Tonasket Property Boundary Dispute


On February 4, 1997, Whitcombe faxed a letter to Barr regarding a boundary dispute related to property the Whitcombes owned in Tonasket, Washington. Barr responded in writing the same day, recommending that they send letters demanding that the neighbors remove their fences and pay rent for the property they were using for grazing. If the neighbors did not respond, Barr recommended filing suit against them. He told Whitcombe that he would charge his usual hourly rate to write the demand letters and estimated how much time it would take. Barr asked Whitcombe to let him know how he wanted to proceed.


On May 16, 1997, Whitcombe wrote Barr and told him what he believed his options were in regard to the boundary dispute. Whitcombe asked Barr what he thought about the options. Barr advised Whitcombe on June 10, 1997 that, in light of the status of Whitcombe's account with the law firm, he would not represent Whitcombe in the Tonasket boundary dispute. Attorneys Liens


On June 23, 1997, the vice president of McAdams, Sklar & Marcott wrote Whitcombe, asking him to bring his account current and to deposit an additional retainer of $5,000 within ten days of the date of the letter to ensure the firm's continued legal service.


Whitcombe responded by disputing that the law firm could demand that he pay an additional $5,000 retainer, along with the balance owing on the account, to ensure continued legal services. He asserted that the firm knew his account might not be kept current because his assets were not liquid. Whitcombe also accused Barr of defeating his chance to negotiate a favorable settlement with the Henaks. Whitcombe asserted that because Barr failed to file the appellants' brief by June 15, 1997, the Henaks did not recognize the merits of the appeal at a time when they were likely to be willing to settle the case.

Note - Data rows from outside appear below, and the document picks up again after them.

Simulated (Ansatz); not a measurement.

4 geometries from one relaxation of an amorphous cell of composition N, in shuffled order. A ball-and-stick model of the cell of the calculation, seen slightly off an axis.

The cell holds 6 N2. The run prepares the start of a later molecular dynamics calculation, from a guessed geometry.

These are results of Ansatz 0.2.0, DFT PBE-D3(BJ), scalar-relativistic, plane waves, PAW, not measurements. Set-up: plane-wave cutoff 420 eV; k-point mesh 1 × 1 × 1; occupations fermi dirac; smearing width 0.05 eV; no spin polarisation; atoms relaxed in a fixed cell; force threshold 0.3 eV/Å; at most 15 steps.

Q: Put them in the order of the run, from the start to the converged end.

Barr responded, claiming he was not aware, and did not believe, that filing the brief by June 15 was crucial to the sale of the property to the DNR. He notified Whitcombe that he and his firm were withdrawing from their representation of him. A month later, Barr filed notices of attorneys liens in relation to the fees and costs Whitcombe owed for the Henak appeal and another matter.


In June 1998, the Whitcombes sued Barr and the McAdams, Sklar & Marcott law firm (collectively referred to as 'the firm'), accusing them of negligence, breach of contract, wrongful termination of services, wrongful filing of the attorneys liens, and violation of the Consumer Protection Act. The firm apparently counter-claimed for fees.


The firm moved for summary judgment, and the motion was granted. Whitcombe moved for reconsideration, but the motion was denied. This appeal followed.


Attorney Malpractice Claim


We undertake the same inquiry as the trial court when reviewing a summary judgment order. Mountain Park Homeowners Ass'n, Inc. v. Tydings, 125 Wn.2d 337, 341, 883 P.2d 1383 (1994). Considering all facts and reasonable inferences from the facts in the light most favorable to the nonmoving party, we determine whether any genuine issues of material fact exist and if the moving party is entitled to judgment as a matter of law. CR 56(c); Tydings, 125 Wn.2d at 341.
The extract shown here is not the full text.